Gerry Barney says updated branding, to be used by Great British Railways, uses too many colours

Wed 22 Sep 2021 01.00 EDT

The designer of the familiar British Rail logo has warned against government plans to revamp the symbol and dismissed an attempt to give it a green makeover as a “load of old bollocks”.

The transport secretary, Grant Shapps, has said his plans for the new Great British Railways will involve “updated versions of the classic ‘double-arrow’ logo” when the system is launched next year. He has promised “a single familiar brand with a bold new vision for passengers – of punctual services, simpler tickets and a modern and green railway that meets the needs of the nation”.

The Rail Delivery Group (RDG) launched a campaign on Wednesday to underline the environmental benefits of train travel, featuring the traditional logo but coloured in four shades of green.

The group, which represents the industry, had wanted octogenarian designer of the original logo, Gerry Barney, to endorse the makeover. But when the Guardian showed him the recoloured version he was appalled.

“I think that’s rubbish,” he said. “I could understand it if they had just swapped red for green. But why on earth have they got that many colours? It’s a load of old bollocks. It’s just a mess.”

Barney, 82, was surprised by the change because RDG has been running a TV advert since August that uses the red version logo very prominently. “It’s nice that they are using again and using it properly, so why would they want to change it?” he said.

The RDG had prepared a supportive quote for Barney, endorsing the green makeover. He refused. “No way”, he said when it was read to him at his home in Epsom.

Barney, who designed the double arrow logo as a 24-year-old lettering artist, is also wary of Shapps’s plan for an updated logo based on the original version.

“I don’t know if it can be updated, it’s so simple,” he said. “They should just leave it well alone – if it ain’t broke, don’t fix it.”

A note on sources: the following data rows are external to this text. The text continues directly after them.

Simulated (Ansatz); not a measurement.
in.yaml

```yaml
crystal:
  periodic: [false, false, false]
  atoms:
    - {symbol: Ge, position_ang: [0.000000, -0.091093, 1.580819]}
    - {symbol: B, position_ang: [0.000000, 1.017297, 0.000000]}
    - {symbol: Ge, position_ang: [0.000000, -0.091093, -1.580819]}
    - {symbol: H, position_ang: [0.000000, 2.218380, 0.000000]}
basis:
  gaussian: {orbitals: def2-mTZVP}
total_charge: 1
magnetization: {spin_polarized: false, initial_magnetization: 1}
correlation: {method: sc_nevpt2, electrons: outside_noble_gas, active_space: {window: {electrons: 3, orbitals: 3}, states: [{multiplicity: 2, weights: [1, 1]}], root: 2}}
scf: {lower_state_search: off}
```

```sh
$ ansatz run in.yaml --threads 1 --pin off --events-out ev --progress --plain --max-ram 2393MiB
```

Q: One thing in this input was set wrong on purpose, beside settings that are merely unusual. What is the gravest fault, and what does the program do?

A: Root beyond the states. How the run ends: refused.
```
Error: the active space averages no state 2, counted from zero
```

Barney came up with the idea for the logo on his commute into work at the Design Research Unit in 1964 from Ealing Broadway to Bond Street.

“The only thought I had was railway lines coming and going,” he recalled. “I did a sketch on the tube on the back of an envelope. It really was an envelope, and I wish I could find it now, it’d probably be worth a fortune. When I got into work I drew it up.”

The design was selected by the board of British Railways, chaired at the time by Dr Richard Beeching. He was best known for closing thousands of miles of branch lines from the network, known as the “Beeching axe”, and had demanded a logo “powerful enough to symbolise the service it stands for”.

Despite successfully meeting the brief, Barney never met Beeching. “I wasn’t allowed to, I was too junior,” he said. “I didn’t even get a ‘thank you’.”

The design was unveiled in January in1965 at an exhibition featuring the logo on everything from wine glasses and carpets to tickets and matchboxes.

The initial reception to the double arrow was mixed. “People said they don’t know if they’re coming or going,” Barney said. At the time, the Guardian said the arrows on uniforms made female staff look like “prim old-fashioned convicts”.

But the logo stuck and soon became a visual shorthand for trains and stations. Barney said: “When they started putting it on road signs I began to realise it was going to last. I’m surprised it’s lasted so long, but they’ll find it difficult to replace it now because it’s on every road sign to a station.”

The logo even survived privatisation in 1996, prompting Labour to accuse the Conservative transport minister of “using the British Rail logo as a fig leaf to cover his embarrassment at destroying the rail network.”

Now Barney is worried his logo could be used to conceal the failings of a rebranded privatised system. “I think the railways should be fully renationalised. Having disparate companies and regions is a load of nonsense. Because each line has its own identity, you’re totally confused. The only reassuring thing is the logo to show you’re at the station.”

He always wanted the logo to be used more boldly. “The first time I sketched it out I covered a whole train with it, from roof to rails, so you could see it a mile away. It looked bloody great, but they wouldn’t do it. They were too apologetic about it, treating it like a badge rather something they were proud of.”

Barney suggests his original bold conception could provide a way of updating the logo now.

“Application is probably the secret to updating it. There’s no point in changing it. They should do what I initially said and do it big.”

But he is not expecting to be approached by rail officials for his views on the revamped logo. “They probably don’t know I’m still alive,” he said.

Barney and his wife celebrated his 82nd birthday last Friday with a trip to Cornwall, by rail.